At some point in the last decade, most large organizations bought into connected planning. One platform, one model, one version of the truth. Finance, supply chain, and commercial teams all working from the same numbers, in real time, without the spreadsheet archaeology that preceded every executive meeting.

The vision is compelling. The reality is that you now have the same arguments about whose numbers are right, but they happen inside a very expensive SaaS platform with a much nicer UI.

What "Connected" Actually Means

A planning model connects data from multiple sources. This sounds straightforward until you realize that each source was built by a different team, governed by different rules, and has a different definition of what "this week's actuals" means.

Sales says revenue when the order is placed. Finance says revenue when it ships. Operations says volume when it hits the warehouse. All three are right by their own definitions. None of them are compatible.

Your connected planning model ingests all three, runs its logic, and produces beautifully formatted output that confidently aggregates numbers that were never meant to be aggregated. Then someone in the meeting asks "which line item is this?" and you spend 25 minutes inside a tool that was supposed to save everyone time.

Assumptions Are Load-Bearing and Nobody Labels Them

Every planning model has assumptions built in. Lead times, yield rates, minimum order quantities, replenishment rules, safety stock formulas. These were set by someone, at some point, under conditions that may or may not still exist.

The insidious thing about a mature planning model is that these assumptions become invisible. They were correct when the model was built. They have been wrong for 18 months. Nobody changed them because nobody is quite sure where they live, and the last person who knew is at a different company now.

When the model output stops matching reality, the first instinct is to question the algorithm. The algorithm is fine. The algorithm is faithfully executing assumptions from a world that no longer exists.

The Dashboard Problem

Connected planning tools produce dashboards. Dashboards produce confidence. Confidence produces decisions. And decisions made with confidence in a model that contains stale assumptions produce expensive outcomes.

I have watched organizations plan entire replenishment cycles off scenarios that looked authoritative because they were in a proper planning tool, color-coded, with variance arrows, when the underlying lead time assumption was based on a supplier relationship that had been renegotiated 14 months prior.

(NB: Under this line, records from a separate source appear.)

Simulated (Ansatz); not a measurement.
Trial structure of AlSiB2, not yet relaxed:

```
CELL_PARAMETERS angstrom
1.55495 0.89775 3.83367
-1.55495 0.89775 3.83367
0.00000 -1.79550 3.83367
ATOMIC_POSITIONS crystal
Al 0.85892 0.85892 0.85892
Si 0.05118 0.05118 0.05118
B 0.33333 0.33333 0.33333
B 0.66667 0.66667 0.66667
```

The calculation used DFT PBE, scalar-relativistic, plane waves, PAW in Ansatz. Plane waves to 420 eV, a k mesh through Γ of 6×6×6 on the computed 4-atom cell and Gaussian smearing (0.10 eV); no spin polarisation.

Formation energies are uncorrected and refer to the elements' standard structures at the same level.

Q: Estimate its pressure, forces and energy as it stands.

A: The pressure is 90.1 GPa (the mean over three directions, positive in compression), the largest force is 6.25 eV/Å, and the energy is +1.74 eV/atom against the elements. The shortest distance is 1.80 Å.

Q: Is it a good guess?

The dashboard is not the truth. The dashboard is a rendering of the model. And the model is a rendering of assumptions made by humans who were doing their best at the time.

What Actually Works

None of this means connected planning tools are bad. They are genuinely useful when used honestly. A few things that help:

Treat assumption management as a first-class concern. Every major assumption in your model should have an owner, a review cadence, and a flag when actuals diverge from the assumption by more than a defined threshold. This is not interesting work. It is the work that makes everything else reliable.

Version your model like code. Know what changed between this week's run and last week's run. Not just the numbers but the structure. If a formula changed, that is a release, not a routine update.

Build in explicit uncertainty. A model that shows one number implies certainty it does not have. Models that output a range, with a clear explanation of what drives the variance, produce better conversations and better decisions. Planners argue less about which number is right when the model is honest about not knowing exactly.

Use AI to surface assumption drift. Train a model to flag when historical actuals are systematically diverging from model outputs across specific dimensions. That divergence is usually a stale assumption trying to get your attention.

The Honest Version of the Value Proposition

Connected planning tools do not give you one version of the truth. They give you one place to have the argument about truth, which is meaningfully better than having it across 14 versions of a spreadsheet on a shared drive with conflicting filenames.

That is real value. It just requires you to maintain the model with the same rigor you would apply to production software.

Otherwise you are not doing connected planning. You are doing disconnected planning with better aesthetics.